EMERYVILLE, Calif. (Business Wire) — Despite decades of difference, women ages 19 to 59 all have one thing in common: during the next ten years, snacking will drive their food intake and become an accepted nutritional practice in their daily life. This forecast comes from The Power of Snacking: The Next Decade of Women’s Changing Nutrition1, the first-ever forecast study sponsored by LUNA, the maker of whole nutrition bars for women, and authored by the Institute for the Future (IFTF), an independent non-profit strategic research group. This forward-looking research examines women’s changing mindsets around snacking, the underlying driving forces, and the roadmap for how, when and why women will choose snacking over meals for themselves and their families.
“We’ve known that snacking nourishes many women, and this study reveals the snacking trend is on a huge upswing and, in the next decade, will overtake conventional eating patterns,” said Paula Connelly, brand director for LUNA. “LUNA’s hope is that the study’s findings will be a catalyst to increase health and nutrition conversations among women so they can support, educate and inspire each other to lead healthier lifestyles.”

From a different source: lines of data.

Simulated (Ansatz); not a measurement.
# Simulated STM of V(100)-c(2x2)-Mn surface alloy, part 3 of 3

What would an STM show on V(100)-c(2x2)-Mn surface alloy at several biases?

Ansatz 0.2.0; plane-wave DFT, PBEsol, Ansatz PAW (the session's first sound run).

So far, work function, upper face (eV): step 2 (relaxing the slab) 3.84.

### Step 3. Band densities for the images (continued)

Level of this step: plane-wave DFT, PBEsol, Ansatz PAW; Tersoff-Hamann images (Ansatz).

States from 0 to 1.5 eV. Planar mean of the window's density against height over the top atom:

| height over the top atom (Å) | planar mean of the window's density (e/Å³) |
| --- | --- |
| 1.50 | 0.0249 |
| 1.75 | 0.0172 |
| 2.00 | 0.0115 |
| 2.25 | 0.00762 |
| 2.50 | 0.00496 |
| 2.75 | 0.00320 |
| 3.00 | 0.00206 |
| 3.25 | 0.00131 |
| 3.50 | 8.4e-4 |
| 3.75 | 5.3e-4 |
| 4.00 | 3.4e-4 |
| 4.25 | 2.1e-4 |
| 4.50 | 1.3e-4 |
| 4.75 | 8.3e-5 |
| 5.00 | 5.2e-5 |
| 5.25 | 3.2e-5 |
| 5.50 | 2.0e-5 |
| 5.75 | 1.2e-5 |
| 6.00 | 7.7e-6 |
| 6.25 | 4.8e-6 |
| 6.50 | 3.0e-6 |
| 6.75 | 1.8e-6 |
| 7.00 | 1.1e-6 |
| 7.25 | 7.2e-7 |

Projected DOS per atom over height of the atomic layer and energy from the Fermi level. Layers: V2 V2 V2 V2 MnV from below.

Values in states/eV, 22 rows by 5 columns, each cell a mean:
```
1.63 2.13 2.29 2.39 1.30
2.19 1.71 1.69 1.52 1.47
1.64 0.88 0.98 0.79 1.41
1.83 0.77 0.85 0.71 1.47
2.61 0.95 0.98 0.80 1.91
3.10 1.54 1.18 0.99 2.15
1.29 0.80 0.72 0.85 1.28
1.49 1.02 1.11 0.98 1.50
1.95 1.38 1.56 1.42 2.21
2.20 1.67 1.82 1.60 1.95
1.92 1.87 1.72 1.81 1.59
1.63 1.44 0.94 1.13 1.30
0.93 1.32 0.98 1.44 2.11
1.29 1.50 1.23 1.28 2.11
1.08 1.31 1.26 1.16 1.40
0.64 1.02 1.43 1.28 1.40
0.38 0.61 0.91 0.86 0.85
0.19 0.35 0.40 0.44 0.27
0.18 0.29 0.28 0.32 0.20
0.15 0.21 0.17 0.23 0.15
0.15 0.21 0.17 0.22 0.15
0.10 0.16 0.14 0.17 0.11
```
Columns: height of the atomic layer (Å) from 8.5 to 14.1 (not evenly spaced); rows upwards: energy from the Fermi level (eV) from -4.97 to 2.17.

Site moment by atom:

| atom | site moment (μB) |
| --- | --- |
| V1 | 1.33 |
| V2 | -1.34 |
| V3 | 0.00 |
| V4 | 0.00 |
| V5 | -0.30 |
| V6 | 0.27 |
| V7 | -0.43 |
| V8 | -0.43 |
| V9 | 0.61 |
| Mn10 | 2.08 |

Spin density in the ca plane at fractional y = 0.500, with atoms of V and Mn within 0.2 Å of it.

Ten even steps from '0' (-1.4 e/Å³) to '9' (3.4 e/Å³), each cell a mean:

The Power of Snacking report identified key snacking behavior transformations emerging over the next decade, some of which include:
- Snack Time is the New Mealtime: Say goodbye to predefined mealtimes. While meals are culturally important, women from their twenties to their fifties will increasingly allow for flexibility in their eating schedules due to the requirements of juggling care giving for elder parents, childrearing and careers. The study reports that the time spent in “secondary eating” – eating outside of traditional breakfast, lunch and dinner -- while doing other activities will continue to soar.
- The Notion of Positive Snacking: Guilt be gone! Women in their mid-thirties to fifties will shift to a more positive mindset about snacking. They will seek foods that not only meet their nutritional needs, but can satisfy indulgent cravings. A movement is underway to bring the pleasure of eating back into women’s lives.
- Technology as a New Life Coach: Younger women aged 20-35, tech-savvy, urban professionals and women managing diet-related health conditions will increasingly turn to technology to guide their nutrition choices. Technology advances will enable women to not only have greater knowledge about food products at the point of purchase but also the effect a specific product will have on their health and overall well-being.
The Menu Ahead
The report identifies behaviors that women can adopt to support a more nutritious way of snacking in the coming decade including:
- Build an Ecosystem of Trusted Resources: Women will increasingly need to find reliable sources whether websites, friends or experts, and tap them to assist in deciphering nutritional information and making optimal snack choices for their lifestyles.
- Realize the Influence of the Gatekeeper Role: While eating habits will alter considerably during the next decade, women will remain the nutritional force in their families. Gatekeepers that improve their own eating habits will positively impact the health of their whole family.
- Snack with Intention: Many of the barriers that prevent women from eating healthy snacks – including limited access to nourishing food choices, not enough time to cook and not enough money to eat well – seem insurmountable to individual women today. Over the next decade the obstacles to healthier snacking will lessen and women of every generation will need to value their health and snack with more awareness and intention.
For additional study findings and a copy of the complete report, please visit www.thepowerofsnacking.com.
ABOUT THE INSTITUTE FOR THE FUTURE
The Institute for the Future (IFTF) is an independent, nonprofit strategic research group with more than 43 years of forecasting experience. The core of its work is identifying emerging trends and discontinuities that will transform global society and the global marketplace. IFTF’s research spans a broad territory of deeply transformative trends, from health and health care to technology, the workplace, and human identity. The Institute for the Future is located in Palo Alto, California. (www.iftf.org)
1Methodology- During July and August 2011, IFTF conducted exploratory group interviews with LUNA and women ranging from 19 to 59 in San Francisco, Austin, Denver and New York. Expert interviews were also conducted on a range of topics including nutrition and women’s values, attitudes and behaviors. Additional IFTF pre-existing research on the future of food and nutrition was also overlaid where appropriate.